Terry’s work spans marketing management, workforce development, career coaching, and what she calls being “a connective tissue for North Carolina,” linking people, entrepreneurs, and small businesses in the Research Triangle Park to opportunities, networks, and new ways of thinking about their skills.
“I’ve always been someone that my network as a whole can really depend on for strategic guidance, depend on for connections, depend on for just overall support,” she said.
Since April, Terry estimates she has helped about 50 people, many of them laid off or struggling to shift jobs in a rocky job market.
“There are hundreds and thousands of people that are currently unemployed right now,” she said. “And in my situation, I was able to quickly pivot and quickly evolve. That’s not everybody’s story.”
A second layoff, and a job market that felt unrecognizable
One of the people Terry helped was Dionne McLean, a Raleigh-based senior manager of strategic partnerships who had also worked at RTI for more than a decade.
“We were both impacted by the federal government contract closures and divisions being shut down,” McLean said.
The layoffs came during what McLean described as an out of the ordinary moment for workers in federally adjacent fields.
“This was just an unprecedented situation,” she said. “There was a bit of angst and anxiety, and that was coming from just the unknown.”
McLean said she entered a job market that felt overwhelming.
“This is truly an employer’s market,” she said. “The pool has gone from hundreds of people to now hundreds of thousands of people that are looking for jobs.”
According to a recent CNN analysis, economists say the US labor market has entered a “low-hire, low-fire” phase, with job growth running at one of its weakest paces in the past two decades—leaving job seekers facing longer, more competitive searches.
Turning networking into a safety net
McLean reached out to Terry for support in June, shortly after Terry launched her business. What Terry offered was not just resume advice, McLean said, but a shift in perspective.
When looking for work, Terry encourages people like McLean to focus less on job titles and more on transferable skills that are marketable: communication, problem-solving, networking.
“Tamara has a vast network of where she’s been, public, private, small, large entities, and so she kind of knows everybody everywhere,” McLean said. “She’s opening up those opportunities of how to walk into a room and what to say when you go into those doors.”
McLean said the support helped her regain confidence during a long and often discouraging job search, and even encouraged her to think about starting her own consulting company like Terry’s.
“I haven’t landed a role as of yet, but…I’ve had more success in landing interviews and having conversations, so my networking has grown exponentially,” she said with a laugh. “So if networking was the job, I’m great.”
What feels personal is increasingly widespread
Neither Terry nor McLean described themselves as federal employees. Both worked as contractors through RTI, serving government clients. Still they said the ripple effects of federal funding cuts have been deeply personal.
McLean said she doesn’t know if people realized the impact the federal government had on North Carolina until cuts were made in 2025.

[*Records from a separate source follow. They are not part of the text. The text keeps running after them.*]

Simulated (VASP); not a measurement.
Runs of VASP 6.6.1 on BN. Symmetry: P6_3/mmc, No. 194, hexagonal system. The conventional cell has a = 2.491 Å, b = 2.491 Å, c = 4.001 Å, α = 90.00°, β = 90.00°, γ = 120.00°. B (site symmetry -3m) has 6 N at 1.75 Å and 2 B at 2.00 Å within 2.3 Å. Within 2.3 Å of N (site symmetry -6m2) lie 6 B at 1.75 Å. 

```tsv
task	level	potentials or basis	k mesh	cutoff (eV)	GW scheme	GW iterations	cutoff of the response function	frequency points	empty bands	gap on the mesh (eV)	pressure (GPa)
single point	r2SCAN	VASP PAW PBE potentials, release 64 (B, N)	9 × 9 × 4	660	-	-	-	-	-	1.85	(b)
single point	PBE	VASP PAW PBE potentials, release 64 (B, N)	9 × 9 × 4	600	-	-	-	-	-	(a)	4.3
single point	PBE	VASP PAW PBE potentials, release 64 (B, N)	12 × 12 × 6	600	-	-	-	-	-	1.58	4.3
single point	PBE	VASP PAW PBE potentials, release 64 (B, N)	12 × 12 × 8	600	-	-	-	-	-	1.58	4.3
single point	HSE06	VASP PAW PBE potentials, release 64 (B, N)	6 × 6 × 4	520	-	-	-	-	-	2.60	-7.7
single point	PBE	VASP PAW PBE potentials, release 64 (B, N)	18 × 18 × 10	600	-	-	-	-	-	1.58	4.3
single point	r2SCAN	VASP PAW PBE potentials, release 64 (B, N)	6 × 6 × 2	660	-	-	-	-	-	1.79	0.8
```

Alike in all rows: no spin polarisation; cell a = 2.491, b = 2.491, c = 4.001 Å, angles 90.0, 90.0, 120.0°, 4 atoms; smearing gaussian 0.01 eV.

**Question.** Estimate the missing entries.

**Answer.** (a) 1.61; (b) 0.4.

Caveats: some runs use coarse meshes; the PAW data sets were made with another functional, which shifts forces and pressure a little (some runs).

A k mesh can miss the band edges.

“When we look at the news and we hear, ‘hey, there’s more job cuts, and we’re cutting these federal categories,’ if you’ve never worked in the federal space, you wouldn’t understand what that means.”
According to Terry, she’s seen firsthand people leave research and government-adjacent work to find other opportunities entirely because of instability.
“The stability that used to be the federal government is no more,” Terry said. “It’s tough for people, and when there is instability, I think people would rather back up and retreat versus jump in the fire, because if you jump in, you may be disappointed.”
Finding purpose
For Terry, the layoff did not derail her sense of purpose. It clarified it.
“I don’t believe we were put on this earth for ourselves,” she said. “But rather our ability to really help other people.”
Her faith, she said, carried her through the uncertainty.
“I didn’t have the A, B, C, D, E, F, G, plan,” Terry said. “But one thing I knew for certain was that I served a good God and that He worked everything out for me.”
And she is clear about why she keeps going.
“I’m looking for opportunities to be a blessing to someone,” she said. “That’s how I live my life.”